It’s Bob Dylan’s party, and he’ll skip it if he wants to. Though the musician was recently awarded the Nobel Prize in literature, it doesn’t appear he’s all that interested in celebrating the occasion—or even acknowledging it at all. The Swedish Academy has reached out to the freewheelin’ folk star several times since his win last Thursday, but hasn’t heard back from him. Now, they’re giving up.

“Right now we are doing nothing. I have called and sent e-mails to his closest collaborator and received very friendly replies. For now, that is certainly enough,” the academy’s permanent secretary, Sara Danius, said in a radio interview on Monday, according to The Guardian. His silence also makes it unclear whether he will attend the annual Nobel celebration on December 10. At the ceremony, winners typically accept a diploma and medal from King Carl XVI Gustaf of Sweden.
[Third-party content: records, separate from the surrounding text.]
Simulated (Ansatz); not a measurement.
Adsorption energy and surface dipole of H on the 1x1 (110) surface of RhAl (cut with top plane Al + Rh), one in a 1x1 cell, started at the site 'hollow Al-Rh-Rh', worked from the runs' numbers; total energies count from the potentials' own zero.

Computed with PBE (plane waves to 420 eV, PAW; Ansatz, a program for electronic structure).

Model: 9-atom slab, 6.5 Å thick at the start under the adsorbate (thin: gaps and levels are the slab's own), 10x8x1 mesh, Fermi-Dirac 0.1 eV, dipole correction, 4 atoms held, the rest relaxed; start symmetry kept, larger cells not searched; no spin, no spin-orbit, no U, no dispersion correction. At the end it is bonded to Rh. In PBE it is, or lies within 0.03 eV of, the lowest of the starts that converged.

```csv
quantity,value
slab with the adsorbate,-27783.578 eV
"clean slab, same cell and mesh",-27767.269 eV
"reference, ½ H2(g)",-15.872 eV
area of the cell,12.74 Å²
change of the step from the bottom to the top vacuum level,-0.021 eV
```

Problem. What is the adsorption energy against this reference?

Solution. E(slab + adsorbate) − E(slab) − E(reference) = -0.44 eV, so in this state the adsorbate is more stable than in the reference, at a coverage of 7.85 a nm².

Dylan also has yet to say anything publicly about his win, despite playing a show in Las Vegas the same day as the announcement. There, he didn’t mention or allude to his new Nobel status at all.

But don’t think twice about the Academy’s feelings. It’s all right, Danius says. “I am not at all worried,” Danius said. “I think he will show up.

“If he doesn’t want to come, he won’t come. It will be a big party in any case and the honor belongs to him,” Danius added.

Though Dylan has remained silent, the world quickly weighed in on his award. While many have made a strong case for his unorthodox win (he’s the first singer to be given the literature prize), others have argued against the Academy’s choice.

“He is a musician, and his relationship with words is as a lyricist, someone whose prose exists inexorably with music,” Matthew Schnipper writes in Pitchfork. “To read his lyrics flatly, without the sound delivering them, is to experience his art reduced.”

“[Popular music] already receives the recognition it deserves. And apart from a few spoken-word awards, no one would expect the highest honors in music to go to a writer,” Anna North writes in The New York Times.

High-profile stars have also voiced some thoughts on the surprising choice. Leonard Cohen, the poetic singer-songwriter who might also one day claim a Nobel Prize, made a funny comparison when asked about Dylan’s win, saying it’s “like pinning a medal on Mount Everest for being the highest mountain.”

Perhaps one day we’ll also hear what Bob Dylan thinks about Bob Dylan winning the Nobel Prize. But in typical Dylan fashion, he’s keeping things a touch mysterious. The times, they are a-stayin’ the same.